Knowing that people, especially asylum seekers, are suffering as a result of Australian government policies is very difficult to stomach. Recently, in response to Prime Minister Kevin Rudd’s Papua New Guinea solution, thousands of Australians have felt a call to action.
However, to date, actions including rallies, engaging with social media and challenging politicians, have had little effect: deterrence policies for asylum seekers are firmly entrenched — or are a precursor to even more forceful deterrents, such as Operation Sovereign Borders. A silver bullet in the refugee debate would be useful.
Here's one: let's redefine asylum seekers as consumers. They are sources of information, participants in a mobilised community, potential communicators and agents of change.
30,000 asylum seekers have arrived in Australia in the past 12 months. We describe them variously as "boat-people", "queue jumpers", "illegals" and "detainees". All of these terms are pejorative and signify our willingness to both dehumanise and devalue people seeking asylum.
There are few other contexts in which a community of 30,000 people is decried as an unwanted phenomenon. To any business, 30,000 represents a potential market. Yet in political terms we have generally accepted that 30,000 extra people is bad for the "national business".
Currently, some corporations have already spotted and seized on the economic boon an asylum community provides. Toll has spruiked its capacity to sell tents; Canstruct has secured contracts to build accommodation en masse.
Many other companies could be challenging government policies in order to allow themselves a slice of the refugee pie.Telecommunications companies, retail giants, infrastructure employers and any business that needs people as either labour or consumers should be fighting for their share.
People smugglers have a fairly indestructible business model based on the awful reality that there are 46 million displaced people across the world. Demand for their service is virtually unlimited. They see people seeking asylum as an economic opportunity – and so can we.
The crassness of this argument is tempered by the fact that this has been the very basis for waves of migration in previous eras. The difference today is perception rather than fact.
Australia has not yet settled on an optimal population for our land mass and resources. We have been hesitant to adopt the notion of a "big" Australia. However, we can be a bigger Australia than we currently are. Our population is currently too small to sustain local manufacturing without relying heavily on exports. Our population is too small to compete with, or have any leverage over, larger and growing economies like Indonesia and China.
Currently, we spend billions on detention centres ($2B per year). We are about to spend millions on Manus and Nauru. People seeking asylum are already consumers – but we can be much smarter and spread the wealth much further.
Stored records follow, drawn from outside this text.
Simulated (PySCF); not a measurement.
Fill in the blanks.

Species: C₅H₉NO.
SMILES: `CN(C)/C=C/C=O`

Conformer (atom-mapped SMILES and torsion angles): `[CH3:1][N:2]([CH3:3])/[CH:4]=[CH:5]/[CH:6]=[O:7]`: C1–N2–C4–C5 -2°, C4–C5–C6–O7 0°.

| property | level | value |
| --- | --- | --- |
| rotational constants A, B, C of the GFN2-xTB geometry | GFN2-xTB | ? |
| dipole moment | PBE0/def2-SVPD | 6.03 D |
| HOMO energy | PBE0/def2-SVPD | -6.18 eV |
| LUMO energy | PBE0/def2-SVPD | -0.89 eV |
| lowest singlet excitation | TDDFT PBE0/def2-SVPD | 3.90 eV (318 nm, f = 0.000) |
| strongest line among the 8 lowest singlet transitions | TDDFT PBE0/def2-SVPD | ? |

Consistent with this construction of immigration would be an offer from a business-person to fly in asylum seekers to Australia. In fact, Clive Palmer already has!
If this argument seems completely morally devoid, it is. And it could work.
If other nations imitated the trend to value people for their purchasing and labour power, we could see a revolutionised shift to absorb rather than shun people fleeing their homelands.
An inventive extension would be to value people seeking asylum as sources of information and participants in a mobilised community. If every asylum seeker was to be given a mobile device enabling them to receive and send information, report incidents, make informed choices, call authorities to account, become empowered, we could see patterns of asylum shift quite dramatically.
In our consumer-driven 21st century world, none of this is completely fanciful. Much of this is already happening – we are just slow to catch on and reap the benefits.
Central to this argument is a revaluation of people seeking asylum to our economy. However, the first step to any reinvention of the refugee debate in the 21st century is to stop seeing asylum seekers as costly threats, but to see them as people. Morally, and economically, people are valuable.